When Elwood died, his son was appointed as personal representative of Elwood’s estate and successor trustee of Grace’s trust. Elwood’s son filed an estate tax return that didn’t include any portion of the trusts under Grace’s revocable trust. He took the position that the withdrawals were made first from the marital trusts, which were fully depleted as a result. This left only the family trust, which wasn’t includible in the estate.

The Internal Revenue Service issued a notice of deficiency seeking to include the full amount of the assets remaining in Grace’s revocable trust as part of Elwood’s estate. It argued that the withdrawals should be deemed to have been made from the family trust. In the alternative, it argued the withdrawals should be deemed to have been made pro rata, so that a percentage (based on the original percentage of the marital assets as a portion of the total trust assets as of Grace’s death) of the remaining assets held in Grace’s trust would be includible.

The estate argued that it was Grace’s and Elwood’s intent to reduce estate taxes and use Grace’s unified credit for the benefit of her descendants; therefore, the withdrawals were intended to be from the marital trust.

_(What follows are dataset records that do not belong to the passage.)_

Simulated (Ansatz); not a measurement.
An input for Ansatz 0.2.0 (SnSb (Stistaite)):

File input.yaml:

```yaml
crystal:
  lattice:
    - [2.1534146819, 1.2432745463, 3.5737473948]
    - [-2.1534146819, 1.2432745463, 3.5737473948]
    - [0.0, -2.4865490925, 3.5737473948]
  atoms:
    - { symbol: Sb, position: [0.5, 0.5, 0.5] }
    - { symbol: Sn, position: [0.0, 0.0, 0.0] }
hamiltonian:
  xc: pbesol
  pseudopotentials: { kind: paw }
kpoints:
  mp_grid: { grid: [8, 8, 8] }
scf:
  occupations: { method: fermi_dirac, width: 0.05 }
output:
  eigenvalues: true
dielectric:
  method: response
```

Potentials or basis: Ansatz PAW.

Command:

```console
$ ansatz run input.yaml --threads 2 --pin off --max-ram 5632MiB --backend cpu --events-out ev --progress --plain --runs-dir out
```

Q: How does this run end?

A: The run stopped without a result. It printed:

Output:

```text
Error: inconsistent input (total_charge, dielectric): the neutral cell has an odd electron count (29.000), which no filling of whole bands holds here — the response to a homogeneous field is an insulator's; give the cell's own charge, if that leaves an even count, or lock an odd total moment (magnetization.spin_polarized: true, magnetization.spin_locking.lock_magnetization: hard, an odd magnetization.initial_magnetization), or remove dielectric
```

The marital trust required all income to be paid to Elwood and authorized distributions for his health, education, support and maintenance. During Elwood’s life, the family trust authorized distributions for Elwood’s health, education support and maintenance. In addition, Elwood had a lifetime and testamentary power of appointment (POA) over the family trust, which allowed him to appoint trust property to any of their children, grandchildren and/or charitable organizations. The Tax Court found that Elwood’s withdrawals that were donated to Morningside College were exercises of his POA over the family trust in favor of charity. However, the Tax Court determined that the last withdrawal, which was deposited into Elwood’s account, was a distribution from the marital trust because Grace wouldn’t have intended discretionary distributions to be made to Elwood from the family trust until the marital trusts were exhausted. The opinion doesn’t cite to a particular provision of the trust instrument on this point, however, and the court didn’t elaborate on why the distribution from the marital trust, at least a part of which was used to make gifts to their children, couldn’t have been construed as an exercise of Elwood’s POA in favor of Grace’s children and grandchildren.  

In the end, the two withdrawals that were donated to Morningside College depleted the family trust, and the remaining property in Grace’s revocable trust was held to be entirely marital trust assets. Elwood’s estate was required to include a little over $600,000 as part of the taxable estate under Internal Revenue Code Section 2044.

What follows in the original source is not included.